Wednesday, September 19, 2018

A day in a writer's life

It's that time in a writer's life– at least in my writerly life– when I am trying to inhabit two worlds. I have been researching THE ANCIENT DEAD, the fourth book in the Amanda Doucette series, for a few months now, and am at the stage where I have written the first three tentative scenes as well as created a vague outline of a few more to follow. And this morning, I am embarking on a two-week location scouting trip to the badlands and prairies of Alberta, where the book is set.

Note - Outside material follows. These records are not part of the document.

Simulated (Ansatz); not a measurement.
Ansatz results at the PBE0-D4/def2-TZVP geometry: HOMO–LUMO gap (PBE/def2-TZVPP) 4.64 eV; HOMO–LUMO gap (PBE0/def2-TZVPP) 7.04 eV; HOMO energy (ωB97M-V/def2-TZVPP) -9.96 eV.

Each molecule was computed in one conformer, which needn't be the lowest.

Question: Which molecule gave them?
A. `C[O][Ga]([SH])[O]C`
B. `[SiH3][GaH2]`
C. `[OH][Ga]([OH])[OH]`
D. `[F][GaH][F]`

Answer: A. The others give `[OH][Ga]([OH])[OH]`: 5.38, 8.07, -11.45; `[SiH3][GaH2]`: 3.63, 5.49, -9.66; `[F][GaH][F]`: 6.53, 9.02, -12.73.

I've often said there is no substitute for standing in the spot where the characters stand, breathing in the scents, listening to the sounds, and seeing how the sun plays across the land. As well, by talking to locals and visiting museums and towns, you uncover all sorts of tantalizing ideas and details that can take the plot in unpredictable directions. It's one reason why I need to go now, while the story is still in its infancy and essentially unformed. (The other reason is called winter). I am really looking forward to figuring out what this book is going to be about at its core! I have the setting, some conflicts, and a buried body waiting to be discovered, but not the mystery behind it all.

But for the past month I have also been trying to line up fall promotional plans for PRISONERS OF HOPE, the third Amanda Doucette novel, due out in three weeks. I've been on the phone to potential launch and book signing venues and emailing back and forth to my publicist about posters, etc. And today the whole enterprise felt much more real when the UPS driver delivered my box of author copies to the door. Yay! The book is in one piece and they spelled my name right!

Switching gears between creative writing and promotional planning is a challenge. Therefore, as much as possible, I try to split up my day. The mornings, when the brain is hopefully fresher, I devote a few hours to writing. I write longhand, and make a right mess while doing it, but it's the most powerful way I know to call up my muse. Curling up in a chair with a cup of coffee at my side, pen in hand and pad of paper in my lap, seems to connect me to my familiar writer self who's been doing this for over sixty years, long before word processors and computers came on the scene.

I usually try to complete at least one scene every morning, so that I can fully engage in the scene and imagine it from beginning to end. Often by the end of that scene I have a good idea of what scene will come next. But I put the writing on the shelf and leave that for the next day.

Instead I celebrate that accomplishment by taking a break. I eat lunch, walk the dogs, swim, or whatever, before settling down in the afternoon to deal with social media, emails, phone calls, and PR writing. This can often take several hours. Then it's unwind and glass of wine time! Of course, there are often other obligations, family and friends, or commitments, but on a day without outside commitments, that's what I aim for. While I am on my research trip, this schedule will blown apart and I'll be lucky to get any scene writing done. But my mind will be churning and storing things up. All to the good.

Now for a little bit of BSP at the end of this blog - part of my PR activities. Here are the dates of the two launch parties I have set up for PRISONERS OF HOPE:

Ottawa launch: The Clocktower Brew Pub in Westbooro, October 16 at 7 - 9 pm, shared with Vicki Delany, who's launching THE CAT OF THE BASKERVILLES

Toronto launch: Sleuth of Baker Street, November 3 at 2:30-4 pm

Those of you within driving distance of either place, come on down to the celebration, and bring a friend! It's free and fun.

3 comments:

John Doe said...

Good read. Thanks for sharing..

Anonymous said...

This part of your good post speaks to me clearly: ..."by talking to locals and visiting museums and towns, you uncover all sorts of tantalizing ideas and details that can take the plot in unpredictable directions. It's one reason why I need to go now, while the story is still in its infancy and essentially unformed."

How wise you are to let your mind and soul fill up with all sorts of goodies that you can select from as your story takes definite form.

Donis Casey said...

congratulations on the upcoming new book, Barbara!